Our team was ready to bring Samuel's dream to life.
Before I head further into the details of the project, I want to go back to a memory which started it all. I started Creventive during my time in High School. While most kids were playing basketball, football, I was running my own business.
My school didn't offer classes to help me with the career I wanted to pursue. We weren't fortunate enough to have art. This lead me to pursuing workshops/classes outside of school. Then I found: Stan Winston School of Character Arts.
It was the perfect medium for learning all aspects of character creation and practical effects. I was finally learning the skill sets I needed to know from some of the best in the industry.
One day Stan Winston School posted about one of their latest partnerships with Magic Wheelchair & the rest was history.
Immediately after seeing the promo, I signed up to volunteer, a few months later...I got the call and began work with Samuel and his family.
The entire process began with fundraising. Between our online campaign, and going door-to-door throughout the Chicagoland area, we are so grateful to have raised a total of $1759.00 from our $1500 goal!
From there, I had multiple meetings with Samuel's family to work on concepts with the rockstar himself. We began with taking measurements of the wheelchair to get an idea of the size and how the costume would attach to his chair. I also went through different examples & references of the cars, and even drew some concepts on-spot.
From there, my teammates & I went on multiple supplies runs to get all the materials together for our project.

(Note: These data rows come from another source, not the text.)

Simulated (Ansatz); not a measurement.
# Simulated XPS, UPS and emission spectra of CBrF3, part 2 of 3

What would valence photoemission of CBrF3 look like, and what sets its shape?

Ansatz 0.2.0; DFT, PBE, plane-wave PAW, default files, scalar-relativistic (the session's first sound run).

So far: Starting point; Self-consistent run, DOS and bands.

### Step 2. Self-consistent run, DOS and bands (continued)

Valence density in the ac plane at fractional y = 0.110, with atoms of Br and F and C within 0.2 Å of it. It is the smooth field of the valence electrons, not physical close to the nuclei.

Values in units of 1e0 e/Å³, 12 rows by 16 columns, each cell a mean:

Once we had all the materials, we began construction. Our original plan was to use l-200 foam, patterned directly off a Teenage Mutant Ninja Turtle toy van. Unfortunately this did not work out, and we had to restart entirely.
We decided to chose a new material that would be lightweight and portable. We went with thin birch plywood with a PVC pipe structure along with many external elements to make his van POP.
The project took a total of 168hrs between conceptualization, patterning, construction, painting, and lots of trial and error.
I'm very grateful to Magic Wheelchair for the opportunity. Their team was responsive to my questions, would assist my needs, and were extremely receptive to my feedback.
Ryan Weimer spoke highly of leaving an impression. The reaction you get from a kiddo when they see their dream come to life is priceless...that couldn't be any more true.
For me, Magic Wheelchair was a chance to go back to my roots. It's why I started Creventive and made puppetry such a huge aspect of what I do.
Puppetry in particular gives so much heart and soul. Kids treat the puppets like they're human beings and the reactions you get are truly priceless...there's nothing quite like it.
Now, I had the chance to do that all over again on a much larger scale. Through meeting and working with people I would've never had the chance to without this, making memories that will last a lifetime.
I am extremely grateful for our entire community for joining Creventive on this journey for bringing Samuel's dream to life, and hope to continue to be involved in great causes like Magic Wheelchair for many years to come.